There is a spurious logic to the Treasury's argument about benefits.

It goes something like this: as we're "all in this together", it's not fair that wages barely budged last year while benefits increased by 5.2%. Inter alia, this reduces incentives to work. So, as "all must play their part in reducing the deficit", benefits should be frozen for a couple of years.

A London broadsheet thought this was a splendid idea, an editorial waxing lyrical about "cacooned welfare claimants" who had "scooped a handsome increase" from the "extraordinarily generous 2012 benefits uprating". Meanwhile, "hard-pressed working families are having to tighten their belts". Let us briefly deconstruct this argument. Ten quick points:

1. Indexation is not an increase. It is an uprating to prevent the poorest becoming even poorer. As Bill Scott of Inclusion Scotland asked yesterday: "If Iain Duncan Smith can freeze benefits, can the Government also freeze food, fuel and transport prices?"

2. Families affected already live on or below the poverty line. Allowing inflation to eat into their benefits merely increases the severity of their poverty in one of the richest countries in the world. (I challenge Mr Duncan Smith to try living on Job Seeker's Allowance.)

3. Support available to households with children has been cut already by 20%. According to the Institute for Fiscal Studies, they have borne the brunt of the cuts. Taking another £10bn out of the welfare budget, while protecting the state pension, would increase that figure to 25%. While Mr Duncan Smith told his Glasgow audience yesterday that Universal Credit will reduce child poverty in Scotland, the IFS says this reduction will be "more than offset" by other changes to tax and benefits. They predict 800,000 more British kids (80,000 in Scotland) will be pushed into poverty by 2020, without a radical shift in policy.
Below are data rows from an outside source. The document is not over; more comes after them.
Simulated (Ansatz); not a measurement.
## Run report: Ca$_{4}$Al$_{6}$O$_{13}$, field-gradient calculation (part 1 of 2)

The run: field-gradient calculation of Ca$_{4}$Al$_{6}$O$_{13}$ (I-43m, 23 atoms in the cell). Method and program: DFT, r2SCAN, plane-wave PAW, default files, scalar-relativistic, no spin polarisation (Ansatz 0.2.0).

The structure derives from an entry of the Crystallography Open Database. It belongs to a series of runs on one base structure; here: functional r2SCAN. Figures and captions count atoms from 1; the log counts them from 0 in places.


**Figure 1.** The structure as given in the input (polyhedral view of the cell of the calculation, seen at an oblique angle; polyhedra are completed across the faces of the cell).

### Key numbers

4. People who rely on benefits also have lost most from deep cuts in local services, on which they rely more than others.

5. "Making work pay" is the Government's mantra but many of Scotland's poorest claimants are those who are in work but who don't earn enough to escape destitution. That's my definition of a "hard-pressed working family". A freeze would hit them hardest, especially as it's combined with penalties for those unable to work more than 16 hours a week, in the tightest labour market in a generation.

6. For the disabled, who have had to jump through absurd Atos-styled hoops to hold on to their benefits, a freeze would add insult to injury. Even those deemed sufficiently disabled to receive state support will be told to meet increases in the cost of food and fuel themselves.

7. All in it together? Proposals to freeze benefits are set against a backdrop of income tax cuts for the richest that hand 14,000 millionaires £40,000 a year each. By contrast, the "extraordinarily generous 2012 uprating" increased JSA for under-25s by £2.80 per week.

8. Pensioners, who account for half the welfare budget, have been assured that state retirement pensions will be excluded from any change or freeze, even if they are multi-millionaires.

9. There is even talk of breaking the link between benefits and average earnings. DWP figures show the value of unemployment benefits compared with wages has already dwindled from 17% in 1980 to 10% today.

10. Taking money from the poorest would damage the entire economy as that is the section of society that can be relied upon to spend what they have.

Still convinced that freezing benefits makes sense? The Coalition can get away with such heartlessness because it has successfully demonised the poor. In the latest British Social Attitudes survey fewer than 60% said the state should be mainly responsible for ensuring the unemployed had enough to live on, down from nearly 90% in 2001. Can the LibDems be relied on to hold out against this scandalous proposal or will they follow Mitt Romney's lead and write off claimants as scroungers?